Salman Rushdie
Getty Images Salman Rushdie is being honored for supporting other Indian artists in the U.S.
The Indo-American Arts Council is celebrating its 15th anniversary on Thursday evening and is honoring Rushdie, along with filmmaker Mira Nair and Dr. Manjula Bansal, for their support and contributions to arts and culture in North America.
The cause is one that is important to Rushdie, who has supported the council since its inception to promote Indian arts and culture to mainstream America. With Indian artists now part of various television shows and films, as well as the literary world, Rushdie says artists from the Indian Diaspora are just getting going. Excerpts from an interview with Rushdie.
You have been honored many times before, how is this different and what does it mean to you?
In a way, honoring me is a way of honoring the organization. It’s a way to jointly celebrate the Indo-American Arts Council making it to 15 years. What has happened during these 15 years is that this community has matured and developed. What I like about IAAC is it’s supporting different forms of art like Indian classical dance here in the U.S., it’s showing how high the level of complexity of the dance is. The literary field has been exploding, the Indian Diaspora writers and not just Jhumpa Lahiri who is good but there are so many great South Asian-American writers now. It’s very encouraging. And I think we’re just getting going. A bee in my bonnet that I have is about the authenticity issue, when you come from a minority group you can only write about your own group. There has been historical pressure from Asian society, their group consistently writes about that and we really have to mature and go beyond that, as writers in America to write about anything in America.
What would that take?
You must be confident. You can see it beginning in Indian filmmakers in the U.S. The more experience there is in these various fields, the broader their canvas will become.

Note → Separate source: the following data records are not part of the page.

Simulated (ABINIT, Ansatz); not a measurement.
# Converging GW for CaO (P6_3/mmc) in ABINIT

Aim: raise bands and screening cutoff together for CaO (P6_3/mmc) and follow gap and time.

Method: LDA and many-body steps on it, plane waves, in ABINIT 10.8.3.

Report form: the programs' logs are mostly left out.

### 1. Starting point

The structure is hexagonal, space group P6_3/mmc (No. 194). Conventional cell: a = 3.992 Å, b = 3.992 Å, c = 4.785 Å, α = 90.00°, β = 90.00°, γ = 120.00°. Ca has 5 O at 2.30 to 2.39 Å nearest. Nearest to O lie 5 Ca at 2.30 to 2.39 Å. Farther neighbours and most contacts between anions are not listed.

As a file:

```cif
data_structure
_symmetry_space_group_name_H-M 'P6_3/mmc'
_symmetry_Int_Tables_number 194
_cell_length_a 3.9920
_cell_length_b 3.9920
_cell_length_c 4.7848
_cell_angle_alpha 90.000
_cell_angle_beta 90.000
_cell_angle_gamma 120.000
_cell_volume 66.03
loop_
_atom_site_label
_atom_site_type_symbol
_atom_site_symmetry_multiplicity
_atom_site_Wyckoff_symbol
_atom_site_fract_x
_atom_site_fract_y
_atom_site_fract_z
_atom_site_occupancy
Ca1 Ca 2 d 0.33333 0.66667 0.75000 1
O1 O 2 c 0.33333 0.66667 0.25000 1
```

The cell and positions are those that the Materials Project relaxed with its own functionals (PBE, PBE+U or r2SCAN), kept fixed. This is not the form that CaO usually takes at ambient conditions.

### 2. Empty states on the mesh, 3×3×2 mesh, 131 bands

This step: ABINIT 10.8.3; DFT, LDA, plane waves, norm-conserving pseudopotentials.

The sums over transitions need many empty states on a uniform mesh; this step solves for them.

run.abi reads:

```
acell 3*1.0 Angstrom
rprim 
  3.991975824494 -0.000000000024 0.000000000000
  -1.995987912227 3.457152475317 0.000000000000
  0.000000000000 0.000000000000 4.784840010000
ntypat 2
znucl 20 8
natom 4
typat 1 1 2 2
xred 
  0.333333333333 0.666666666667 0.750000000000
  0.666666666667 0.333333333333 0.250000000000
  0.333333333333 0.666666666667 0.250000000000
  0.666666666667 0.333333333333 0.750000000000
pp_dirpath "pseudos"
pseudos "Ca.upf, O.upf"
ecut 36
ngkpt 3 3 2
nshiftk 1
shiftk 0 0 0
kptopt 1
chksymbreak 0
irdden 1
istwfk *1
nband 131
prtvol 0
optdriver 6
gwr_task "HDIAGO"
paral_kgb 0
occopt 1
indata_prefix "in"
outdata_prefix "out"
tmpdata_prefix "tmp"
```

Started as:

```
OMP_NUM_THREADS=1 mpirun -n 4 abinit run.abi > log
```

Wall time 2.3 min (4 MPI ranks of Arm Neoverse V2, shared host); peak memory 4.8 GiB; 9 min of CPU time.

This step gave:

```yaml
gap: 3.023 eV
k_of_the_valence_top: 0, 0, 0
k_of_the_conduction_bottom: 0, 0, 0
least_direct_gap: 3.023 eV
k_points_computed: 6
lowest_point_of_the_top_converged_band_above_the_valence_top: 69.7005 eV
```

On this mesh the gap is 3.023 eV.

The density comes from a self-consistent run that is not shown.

As a person of literary note, what would you say to young inspiring writers in the world of social media and short attention spans?
I don’t think it will affect it that much. Every time there has been a new form of communication that has emerged, people have always predicted that it will kill the novel. Radio was supposed to have killed the novel. Movies, TV were supposed to kill the novel, but none of them have done that. There is something very persistent about sitting quietly and enjoying an interaction between the reader and the words in a book. People really like it. I think the novel has never had the size of audience that an episode of “Friends” has, unless it’s been freakishly like Harry Potter or the Twilight books, or God help us, “50 Shades of Grey.” The number of people reading the novel style has stayed the same, remarkably loyal.
You talk to a lot of your fans on Twitter. What has been most surprising to you when Tweeting?
A couple of years ago, a friend of mine bullied me to use it. As long as you don’t take it too seriously, it’s quite enjoyable. I like it not for what I’m able to say, but the speed at which news reaches me. I get news on what is happening around the world long before I get it from TV or radio. I found out yesterday of the passing of Doris Lessing who is an old friend. I saw it as a posting on Facebook. It’s clear that there are aspects of social media that have been valuable, for instance in the Arab spring, those young people passing information to each other. My great worry about the Internet in general is related to the issue of anonymity. When people are able to speak anonymously, it makes them much less careful about they say, and therefore can be less courteous, more anonymous and rude. I worry about the growth of this culture of rudeness and triviality. There is just an enormous avalanche of garbage and good things can get lost. Thanks to the Internet, it’s essentially impossible to ban a book. It’s a tool and we will learn how to use it.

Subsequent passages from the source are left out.